Did You Know Tobe Hooper’s ‘Eaten Alive’ is Based on a True Story?
Sometimes it’s the absurd films that boast the greatest honesty. We see the old “Based on a True Story” pop up on the screen so often that it’s hard to invest in it, at all. However, every once in a while we see a movie that is actually remarkably similar to the strange occurrences from which said film is based upon.
As gruesome as it sounds, Tobe Hooper’s 1976 killer crocodile picture, Eaten Alive, is a little too close for comfort.
Joe Ball, the man in which the movie is based on, reportedly fed up to 20 women to his pet crocodile in the 1930s. His practices hint at a psychologically fractured mind, possibly triggered by women (perhaps that stems from his youth and motherly figures in his life, but keep in mind this is all speculation.
Look at the character in Hooper’s film. We’re not talking about a real, genuinely pleasant guy, but we are looking at a man who – if you’re willing to stretch theories far – could have had an underlying motive for his action.
Maybe he just couldn’t afford another (massive) mouth to feed.
I’m reaching here, aren’t I?
Well, enough of the babble. What’s interesting about this surprisingly enjoyable exploitative and cheap film comes with its ironic nature: We all rented this (gotta love that old VHS cover) movie because we wanted to be entertained and know that any actress tossed to the croc were safe, and walked away unharmed… Maybe it’s a good thing I didn’t know of Joe Ball and his serial killing obsession from which the movie is based. That may have creeped me out just a bit too much.
If you like being creeped out, though I should probably tell you that Ball’s existence ended in almost haunting fashion. He was pulled over one evening, and – probably (again, my opinion) out of guilt or fear of imprisonment – he turned his own firearm himself, ending his life and thus never being forced to face the families of those he killed.
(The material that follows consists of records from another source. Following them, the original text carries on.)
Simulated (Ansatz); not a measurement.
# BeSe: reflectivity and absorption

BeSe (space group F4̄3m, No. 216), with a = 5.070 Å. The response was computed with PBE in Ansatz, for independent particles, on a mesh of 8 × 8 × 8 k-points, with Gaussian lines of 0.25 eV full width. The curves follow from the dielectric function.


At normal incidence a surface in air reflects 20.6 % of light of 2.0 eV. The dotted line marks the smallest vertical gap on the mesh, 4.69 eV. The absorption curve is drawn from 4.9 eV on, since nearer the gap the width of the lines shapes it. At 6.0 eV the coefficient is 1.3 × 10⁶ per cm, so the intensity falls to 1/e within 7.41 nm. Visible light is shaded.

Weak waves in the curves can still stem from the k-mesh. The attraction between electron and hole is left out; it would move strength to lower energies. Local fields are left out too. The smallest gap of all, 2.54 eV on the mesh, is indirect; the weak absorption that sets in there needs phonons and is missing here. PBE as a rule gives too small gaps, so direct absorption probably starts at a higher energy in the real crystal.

It was September 24, 1938 when he pulled his own plug. Up to that point Joe Ball had lived a busy and interesting life, after serving on the frontlines in World War I, he became a bootlegger, and then opened a saloon in which he built a hole in the establishment so that he might entertain crowds by feeding the in-house crocodiles cats and dogs.
We all know how things escalated from there.